Arsenal boss Mikel Arteta insists he was not the “problem” which caused Pierre-Emerick Aubameyang to leave for Barcelona – but instead was trying to be the solution to ongoing issues with the striker.
Aubameyang left the Emirates Stadium last week after becoming the latest player to agree a contract termination with the club, allowing him to sign for the Catalan giants on a free transfer.
The 32-year-old had not played for Arsenal since December after he was dropped and stripped of the club captaincy by Arteta as a disciplinary measure after returning late from an agreed break.
Asked at his unveiling as a Barcelona player what had happened in north London, Aubameyang replied: “I think it was a problem just with him (Arteta).
“I can’t really tell you much. He wasn’t happy and that was it. I can’t say anything else because that’s what happened. I wasn’t very happy and I’m better this way.”
Arteta, though, countered those claims as he addressed the media on the eve of Arsenal’s Premier League trip to Wolves.
“You ask the question directly to me, so I respond. I am extremely grateful for what Auba has done at the club, for his contribution since I have been here and the way I see myself in that relationship is the solution, not the problem,” he said.
“What I am saying is that I’ve been this solution, 100 per cent, I can look in the eye of anybody.
“I do lot of things wrong, for sure. But the intention all the time is the best – and not for me, it is for the club and for the team.”
It is not the first time Arteta has won a battle of wills with the club’s top earner after Mesut Ozil was ostracised from the first-team before he left for Fenerbahce in January 2021 after his contract was terminated.
Such decisions may raise eyebrows but Arteta believes they are in the best long-term interests of the club.
“I don’t send (a message),” he said. “It is not me here, it is the club and we make the decisions to defend the club, to try and improve the club as much as possible to respect the values and traditions of this club.

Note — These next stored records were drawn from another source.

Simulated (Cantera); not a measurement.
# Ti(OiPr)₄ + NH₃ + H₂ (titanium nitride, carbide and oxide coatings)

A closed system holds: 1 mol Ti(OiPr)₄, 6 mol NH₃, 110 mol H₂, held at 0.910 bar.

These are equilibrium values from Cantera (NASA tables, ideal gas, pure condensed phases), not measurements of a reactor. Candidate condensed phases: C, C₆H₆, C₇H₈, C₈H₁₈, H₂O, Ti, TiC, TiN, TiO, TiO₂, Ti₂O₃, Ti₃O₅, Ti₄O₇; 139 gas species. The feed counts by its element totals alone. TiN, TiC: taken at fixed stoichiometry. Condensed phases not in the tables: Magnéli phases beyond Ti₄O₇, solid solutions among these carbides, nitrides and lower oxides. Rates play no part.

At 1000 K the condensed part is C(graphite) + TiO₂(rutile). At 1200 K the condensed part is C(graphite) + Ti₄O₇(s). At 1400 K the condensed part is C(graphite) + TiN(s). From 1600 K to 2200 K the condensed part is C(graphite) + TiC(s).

“Obviously you talk much more about the difficult decisions than the positive ones. But there are far more positive decisions than difficult ones .
“But those ones (terminating contracts), at the end, I think they will become very, very positive as well but today that is probably difficult to see.”
Asked if the club were now past the point where they had to release players from their contracts, Arteta added: “Hopefully, but the turn-around of the squad, when we had that many things to do and we have already seen the amount of changes and the contractual situations that are very much attached to those players are really difficult to handle.
“If we want to thin the squad to have the capacity to evolve and improve it you have to make those decisions when you have the opportunity.
“Sometimes you want to do it and you don’t have (the opportunity), sometimes you have but the player doesn’t want to do so.
“We believe it was the right thing to do. But as always only results will tell when you are right or wrong. That ball has to be in the net.”
The onus on scoring those goals to keep alive Arsenal’s top-four ambitions in the absence of Aubameyang now fall on Alexandre Lacazette and Eddie Nketiah.
Both men have less than six months remaining on their respective contracts but Arteta has backed them to fill the void – despite scoring just three Premier League goals between them so far this season.
“Auba’s trajectory at the club and the importance of his goals is unquestionable,” Arteta said, also confirming Lacazette will captain the side for the time being.
“But we have other players, and we believe we have other qualities in different ways to try to accomplish the amount of goals that we need in the team. That’s what we are going to try to do.”